So diesel engine oils are far better oils, for ALL engines, petrol or diesel.

The grades to use hardly matters at all as long as it is an ENGINE oil. You will probably destroy your engine if you fill the sump with EP140 axle oil for example, but any engine oil with more or less any combination of SAE grades from 5 to 50 with or without a W is going to be just dandy,

In really REALLY cold weather a LOW grade number will make starting slightly easier especially if is has a W too, such as 10W-40 or even thinner, 5W-30 for instance.

In the summer, maybe a 20-50 would be good, with or without the W.

But, DO NOT GET NEUROTIC and DO NOT GET RIPPED OFF!

Choose a good basic grade of oil such as any of the tractor universals with a grade of about 15W/40 and off you go knowing you are using the best there is and not getting robbed.

When you think of the abuse farmers give their diesel engines, you can be sure the oil people supply the best of stuff!

Just repeat after me - "Fully synthetic oils are NOT better lubricants. They just cost ten times as much and last up to twice as long".

The maths isn't that difficult to work out.

So ... why do the User Manuals specify all those grades and BRANDS of oils? Easy - because the oil companies pay them BIG BUCKS to do that! An incredible amount of money is spent on oil advertising. They used to say that Castrol spent more money advertising GTX than they spent making the oil! In those days Castrol didn't tell you the grade and the oil was a pathetic blend almost a monograde. The only clever thing about it was the incredible HYPE. Smart people used Duckhams 20-50, but that didn't last after BP bought Duckhams. Things have changed since hopefully. But remember, advertising costs are factored in to the cost of the oil, so guess who pays for every penny of it at the end of the day.

Buy quality oils, buy in bulk, do not buy "trendy" or "synthetic" oils and use the good value to change the oil and filter every 5-6,000 miles.

Changing the oil (that is, draining it right out) is BY FAR the most effective way of removing all the crap, acids, water, carbon black, metal fragments and so on. Using synthetic oils for twice as long means all that bad stuff stays in the engine much longer, eating away at your bearing rings and pistons all the time.

DIY oil and filter changes are so easy, and so cheap, we should do it often. It costs me under £10 to change the oil and filter in my Disco TD5. That's a tad less than a LR main dealer would charge!
 
I found that comma did do a very nice 15w50 enhanced mineral oil which the 72 RRC just loves with those wondefull old british tolerances :D

They stopped doing it but as it was only £10.13+vat for 5 litres I bought 8 cans, that should keep the old girl going untill I get my mega motor built/fitted for it.
 
My oil comes in a big steel barrel, 210 litres at a time. No messing!

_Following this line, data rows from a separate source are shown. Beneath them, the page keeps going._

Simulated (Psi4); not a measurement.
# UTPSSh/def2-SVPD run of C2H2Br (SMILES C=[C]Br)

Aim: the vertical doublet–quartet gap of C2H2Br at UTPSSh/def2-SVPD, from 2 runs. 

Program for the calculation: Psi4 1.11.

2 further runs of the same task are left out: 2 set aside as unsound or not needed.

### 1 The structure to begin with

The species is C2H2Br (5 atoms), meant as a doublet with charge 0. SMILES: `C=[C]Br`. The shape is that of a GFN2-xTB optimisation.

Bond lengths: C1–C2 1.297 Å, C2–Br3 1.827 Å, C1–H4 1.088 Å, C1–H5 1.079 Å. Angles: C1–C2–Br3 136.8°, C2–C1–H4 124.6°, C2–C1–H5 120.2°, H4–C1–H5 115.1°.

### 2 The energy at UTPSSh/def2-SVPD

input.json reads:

Engine oil is engine oil. Start there.
quite right,

Longlife servicing is bollox. Use fully synthetic in it and change every 5-8k
i dont even worry to much about syn... or not. my motto is "it'll go further on the wrong oil than on no oil" i use either oil fot lorries, delivered in bulk, or when that source dried up, oil from the local farm suppily place, 5 gallon jars, last stuff was castrol though...
 
I change mine every 5k miles for stuff from local transport co does the job for not a lot of cash and as was said better to get the crap out than leave it in doing damage
 
The words of the legendary CharlesY...

People get all excited about oil grades, so they get ripped off by the oil sellers who make BIG BUCKS selling ridiculously expensive potions in fancy plastic bottles.

My oil comes in a big steel barrel, 210 litres at a time. No messing!

Engine oil is engine oil. Start there.

Next, is it a petrol engine or a diesel?
Petrol engines get the crappy puny left-overs oils because they work under a lot less strain, and don't get polluted with carbon black.
Diesel engines get tougher grades of oil because these engines work harder all the time and there's a lot more carbon black gets into it down past the piston rings.
So diesel engine oils are far better oils, for ALL engines, petrol or diesel.

The grades to use hardly matters at all as long as it is an ENGINE oil. You will probably destroy your engine if you fill the sump with EP140 axle oil for example, but any engine oil with more or less any combination of SAE grades from 5 to 50 with or without a W is going to be just dandy,

In really REALLY cold weather a LOW grade number will make starting slightly easier especially if is has a W too, such as 10W-40 or even thinner, 5W-30 for instance.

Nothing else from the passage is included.